Peking University graduate Yu Yanru has filed a lawsuit against her former school in the Haidan district, alleging that the university illegally revoked her degree over allegations of plagiarism.
Yu, who received her doctorate in 2013, found herself at the center of a plagiarism controversy shortly after graduation when the Chinese Journal of Journalism and Communication reported that Yu had plagiarized in a thesis she had submitted and the journal had published.
This prompted Peking University to announce that it would revoke Yu’s doctorate and graduate degrees as well as other certificates if the accusation turned out to be true. After an investigation, it went through with its threats.
However, Yu has hit back, filing suit against the school saying that the revocation is against national policy. According to Yu, schools can only revoke degrees when the student’s degree thesis was found to be plagiarized but the one submitted to the journal was a separate work.

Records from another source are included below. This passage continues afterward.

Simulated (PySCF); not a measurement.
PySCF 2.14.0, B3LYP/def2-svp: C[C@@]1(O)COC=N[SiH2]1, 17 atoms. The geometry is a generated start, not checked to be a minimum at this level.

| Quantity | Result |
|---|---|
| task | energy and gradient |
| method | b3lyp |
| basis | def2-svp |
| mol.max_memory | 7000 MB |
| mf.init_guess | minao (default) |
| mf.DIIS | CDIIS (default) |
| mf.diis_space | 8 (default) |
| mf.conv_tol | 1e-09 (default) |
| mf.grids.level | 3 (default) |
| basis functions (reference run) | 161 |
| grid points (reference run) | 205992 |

The school claims it acted within the lines of the nation’s policies.
While such lawsuits are a novelty in China, they’ve been surprisingly frequent in the United States, where students who are expelled or otherwise reprimanded for plagiarism frequently take to courts to plead their case, usually with little success.
Likewise, a similar lawsuit failed in Germany when for Education Minister Annette Schavan unsuccessfully took to the courts to fight the revocation of her doctorate.
Still, some students have been successful in similar lawsuits in China. One student, who sent a peer to take an exam for him and was expelled, successfully got the court to force the school take him back on the grounds that it violated his right to an education.
The most recently lawsuit, however, is the natural outcome of China’s recent efforts to crack down on academic dishonesty. The country has enacted new regulations that strongly punish those who are caught cheating, plagiarizing or committing any kind of academic fraud.
As China is learning, tough policies are only the beginning of dealing with academic dishonesty. Policies have to be backed up with tough, fair and consistent enforcement.
And therein lies one of the bigger challenge. Even if publications, grant-funding institutions, universities and other academic bodies support and enforce the new standards, they’ll mean little if they don’t hold up in court.
If plagiarists can trivially turn to the courts to overturn any decision made against them, the policies will inevitably fall apart.
So while the outcome of Yu’s case is up in the air, the case could wind up being significant to China’s future when it comes to matters of academic integrity, especially if the court provides an easy way for plagiarists to escape their punishments.